Unilingua

Mon Sep 19 15:58:48 CEST 2005

On 9/17/05, Tex Texin <tex at xencraft.com> wrote:
> So I suggest this represents an upper bound of sorts
> for how likely it is less motivated, less knowledgable, people will be to
> use proper language tags for less critical needs. So language tags will be
> more wrong on average than encoding tags.
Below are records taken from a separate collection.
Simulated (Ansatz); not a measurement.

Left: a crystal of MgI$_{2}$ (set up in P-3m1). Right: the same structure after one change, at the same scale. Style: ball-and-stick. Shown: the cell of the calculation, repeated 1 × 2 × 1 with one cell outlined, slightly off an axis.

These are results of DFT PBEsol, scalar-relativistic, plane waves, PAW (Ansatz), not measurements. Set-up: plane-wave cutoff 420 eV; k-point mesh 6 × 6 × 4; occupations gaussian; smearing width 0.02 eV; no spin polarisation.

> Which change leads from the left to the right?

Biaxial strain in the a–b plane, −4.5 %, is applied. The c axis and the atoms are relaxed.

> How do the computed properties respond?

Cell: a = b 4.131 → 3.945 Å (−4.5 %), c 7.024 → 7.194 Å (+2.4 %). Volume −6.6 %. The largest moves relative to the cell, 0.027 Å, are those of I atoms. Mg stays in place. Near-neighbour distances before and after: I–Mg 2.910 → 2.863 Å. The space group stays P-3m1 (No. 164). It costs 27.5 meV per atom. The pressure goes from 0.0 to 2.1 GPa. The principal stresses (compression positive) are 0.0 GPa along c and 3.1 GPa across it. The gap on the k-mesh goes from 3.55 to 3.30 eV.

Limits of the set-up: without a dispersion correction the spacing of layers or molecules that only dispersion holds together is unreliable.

In my experience with Project Gutenberg's Distributed Proofreaders,
I've spent a lot of time explaining encodings, and I don't think half
the people have any more clue than when I started. On the other hand,
I've once or twice had to discuss the difference between Greek,
Ancient and Greek, Modern and Scots, English and Middle English, but
it's not a continuing problem.

It will get a little more hairy when we move to XML and there's use of
language tags that aren't from a drop-down list, but I don't forsee
the problems you do. Sure the occasional quote is going to be marked
French when it should be marked Italian, but I don't see how any
tagging standard is going to prevent that.

> So yes there are guides in 3066bis, but I need an expert to interpret them,
> especially for languages beyond the few most popular ones.

So why do you keep talking about Japanese? Navaho is one of the
easiest language in the world to tag; there's one tag, nv, and no
reason to use anything else. Same with dozens of other languages.
Sure, it's hard to clearly identify a few of the minor languages, but
you probably don't need an expert to interpret them; you probably will
never encounter an ambigious case, because they're all so rare.

English in a broad sense has four tags: ang, enm, sco and en, and a
huge collection of dialects. Tagging English text is subject to a host
of ambiguities; when, if ever, is it appropriate to use en alone? If
Dickens, or worse Chaucer, is published in modern American spelling,
how should they be tagged?  But that's one of the world's most popular
languages. Chinese has its own issues, but that's another of the
world's most popular languages. We could add all the conlangs we
wanted, and it wouldn't add or subtract from those issues one bit.

> The point was we need not have bothered the whole internet
> community with the request nor burdened it with the ongoing weight of
> remembering that once somebody needed a boont tag. 

I don't understand how it's a burden.

> I don't see how this can
> be used by non-linguists to tag content properly. 

Tag with the flat language tag; which one should be obvious 99.9%
percent of the time. It may be underspecified, but it won't be
incorrect.